There is nothing more heartbreaking than seeing a person curled up on a cold winter night in a business’s doorway- yet we keep walking. Why is this? Most often we forgo moments of connection and understanding out of fear and preconceived judgments. We instead offer sympathy, but sympathy does little to truly help or understand the complexity of homelessness. Trading sympathy for empathy is one way in which we can change the narrative of these interactions and bring about real change.
Empathy is a word we all know, and according to Merriam-Webster, the official definition of empathy is the “action of understanding, being aware of, and vicariously experiencing the feelings, thoughts, and lived experiences of another person without having actually gone through them ourselves.”
According to New Story Charity, it’s estimated that about 2% of the population, or 154 million people, are experiencing some kind of housing insecurity. Despite what some may think, this is not a small or insignificant number of people. This is an entire population of people that is in a situation many of us could be put into at any moment. Empathy helps us humanize each other and relate to those in situations such as homelessness whereas sympathy keeps us at arm’s length from what is really happening.
Often, people experiencing homelessness express feelings invisible to society. This is because as a society, we have placed labels or preconceived notions on this group as a whole. We label these individuals as lazy, mentally ill, addicted to drugs, criminals, and just about anything else that allows us to distance ourselves from them; thus, excusing the inconsiderate treatment those experiencing homelessness receive.
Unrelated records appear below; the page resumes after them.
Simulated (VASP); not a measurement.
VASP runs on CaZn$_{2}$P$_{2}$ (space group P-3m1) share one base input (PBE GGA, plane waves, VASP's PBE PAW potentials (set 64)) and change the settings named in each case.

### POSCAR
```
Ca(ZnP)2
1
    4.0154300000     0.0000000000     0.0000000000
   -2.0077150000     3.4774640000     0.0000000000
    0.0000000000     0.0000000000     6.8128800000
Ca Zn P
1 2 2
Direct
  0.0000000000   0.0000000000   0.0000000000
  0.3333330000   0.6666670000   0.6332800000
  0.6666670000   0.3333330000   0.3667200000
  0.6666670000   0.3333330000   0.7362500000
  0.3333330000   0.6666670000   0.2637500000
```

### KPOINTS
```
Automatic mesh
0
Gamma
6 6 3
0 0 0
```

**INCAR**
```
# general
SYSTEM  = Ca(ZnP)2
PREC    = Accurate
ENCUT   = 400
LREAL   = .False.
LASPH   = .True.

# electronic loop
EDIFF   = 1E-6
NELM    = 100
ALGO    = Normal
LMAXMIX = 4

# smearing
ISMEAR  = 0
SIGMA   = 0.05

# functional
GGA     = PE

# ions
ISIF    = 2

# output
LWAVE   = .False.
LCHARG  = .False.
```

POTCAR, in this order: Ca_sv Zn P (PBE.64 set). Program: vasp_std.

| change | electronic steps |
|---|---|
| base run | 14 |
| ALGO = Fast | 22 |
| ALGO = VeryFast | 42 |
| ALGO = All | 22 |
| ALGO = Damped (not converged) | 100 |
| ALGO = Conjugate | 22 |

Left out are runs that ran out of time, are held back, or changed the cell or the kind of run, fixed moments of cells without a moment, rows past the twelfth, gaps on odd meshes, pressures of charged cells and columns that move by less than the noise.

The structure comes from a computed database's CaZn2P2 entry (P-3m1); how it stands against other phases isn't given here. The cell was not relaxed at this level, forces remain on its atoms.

The reality is that unhoused people are people. They are someone’s brother, aunt, sister, cousin, neighbor, best friend, or partner. They are not invisible. They are real and raw humans who are suffering right in front of us. To ignore them and act as if they don’t exist is a blatant denial of their reality and lived experiences.
People who struggle with housing insecurity also have a host of other issues just like you and me. They have personal issues, family issues, health issues, and financial issues. These individuals are trying to survive, having to do that on the streets or in shelters or from a friend’s couch can leave them feeling incredibly vulnerable. According to the nonprofit Father Joe’s Villages, 70% of unhoused people experience mental health issues, and 58% have some kind of disability. A very significant type of trauma is left behind when we, as a society, treat unhoused people as if they are invisible.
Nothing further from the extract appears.